Direct methods for solving large sparse linear systems of equations are popular because of their generality and robustness. As the requirements of computational scientists for more accurate models increases, so inevitably do the sizes of the systems that must be solved and the amount of memory needed by direct solvers.
For many users, the option of using a computer with a sufficiently large memory is either not available or is too expensive. Using a preconditioned iterative solver may be possible but for the "tough" systems that arise from many practical applications, the difficulties involved in finding and computing a good preconditioner can make iterative methods infeasible. An alternative is to use a direct solver that is able to hold its data structures on disk, that is, an out-of-core solver.
In this talk, we will explain the multifrontal algorithm and discuss the design and development of a new HSL sparse symmetric out-of-core solver that uses it. Both the system matrix A and its factors are stored externally. For the indefinite case, numerical pivoting using 1x1 and 2x2 pivots is incorporated. To minimise storage for the system data, a reverse communication interface is used. Input of A is either by rows or by elements.

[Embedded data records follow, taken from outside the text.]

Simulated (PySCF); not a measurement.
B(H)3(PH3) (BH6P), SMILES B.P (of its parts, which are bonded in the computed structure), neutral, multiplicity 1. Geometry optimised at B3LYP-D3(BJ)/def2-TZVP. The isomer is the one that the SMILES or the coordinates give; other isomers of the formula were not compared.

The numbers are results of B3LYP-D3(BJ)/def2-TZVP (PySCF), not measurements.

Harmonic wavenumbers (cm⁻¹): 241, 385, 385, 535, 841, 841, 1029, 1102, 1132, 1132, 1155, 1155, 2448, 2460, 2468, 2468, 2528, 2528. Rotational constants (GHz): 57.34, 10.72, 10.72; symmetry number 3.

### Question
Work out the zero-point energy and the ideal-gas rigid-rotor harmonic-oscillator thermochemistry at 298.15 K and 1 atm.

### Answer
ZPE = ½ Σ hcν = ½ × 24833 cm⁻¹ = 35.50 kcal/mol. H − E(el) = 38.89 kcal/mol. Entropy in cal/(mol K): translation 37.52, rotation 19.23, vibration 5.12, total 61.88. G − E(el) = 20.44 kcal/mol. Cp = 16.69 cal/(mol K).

An important feature of the package is that all input and output to disk is performed through a set of Fortran subroutines that manage a virtual memory system so that actual i/o occurs only when really necessary. Also important is to design in-core data structures that avoid expensive searches. All these aspects will be discussed.
At the time of writing, we are tuning the code for the positive-definite case and have performance figures for real problems. By the time of the seminar, we hope to have developed the indefinite case, too.